In upholding the High Court's decision, the Court of Appeal held that the release clause had the effect of compromising claims in fraud, dishonesty and conspiracy brought by Maranello Rosso Limited (MRL), notwithstanding that the release clause did not expressly refer to claims of that nature. 


The background to the case concerned a collection of classic cars comprising 33 Ferraris (including a very valuable Ferrari 250 GT) and 38 Arbarths. MRL acquired the cars in May 2014 with the help of a €90m facility agreement provided by the First Defendant, Lohomij, and with the intention to sell the cars at a profit by auction through the Second Defendant, Bonhams – MRL believed that if auctioned separately they would realise as much as €150m. 

Subsequently, in April 2015 MRL sent a letter of claim to Bonhams alleging negligence and breach of duty, and seeking losses of in excess of £20m which (MRL said) resulted directly from Bonhams' promotion and conduct of an auction of 10 cars that had taken place in Quail Lodge in California. Although the letter of claim did not make express reference to claims in fraud or conspiracy, it did make numerous broader assertions of duress, bad faith and illegality, and that Bonhams had acted in its own interests rather than that of MRL. 

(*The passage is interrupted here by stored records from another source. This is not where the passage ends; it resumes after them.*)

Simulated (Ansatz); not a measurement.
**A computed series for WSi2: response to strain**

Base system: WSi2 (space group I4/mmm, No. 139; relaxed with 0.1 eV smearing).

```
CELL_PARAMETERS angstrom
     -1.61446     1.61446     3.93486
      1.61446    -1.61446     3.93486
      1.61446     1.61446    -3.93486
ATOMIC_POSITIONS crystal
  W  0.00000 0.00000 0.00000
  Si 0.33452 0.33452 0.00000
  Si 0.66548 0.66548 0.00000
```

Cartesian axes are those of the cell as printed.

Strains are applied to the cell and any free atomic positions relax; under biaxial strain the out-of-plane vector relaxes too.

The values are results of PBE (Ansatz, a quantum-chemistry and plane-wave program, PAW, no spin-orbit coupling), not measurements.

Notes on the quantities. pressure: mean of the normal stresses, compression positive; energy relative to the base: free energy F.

Following negotiations, MRL, Lohomij and Bonhams entered into a settlement agreement in July 2015 by which Lohomij and Bonhams were released from "all and any Claims" (the Settlement Agreement). 'Claims' was broadly defined in the Settlement Agreement, and encompassed all causes of action, whether or not known to the parties. It did not, however, refer to any claims in fraud, dishonesty or conspiracy.  

In May 2020, MRL then commenced proceedings against Lohomij and Bonhams (and other associated parties, the Defendants) for alleged unlawful means conspiracy and dishonest assistance. Allegations were made of wrongdoing both before and after the date of the Settlement Agreement. The High Court dismissed all of MRL's principal claims on the basis that they had been released by the Settlement Agreement.  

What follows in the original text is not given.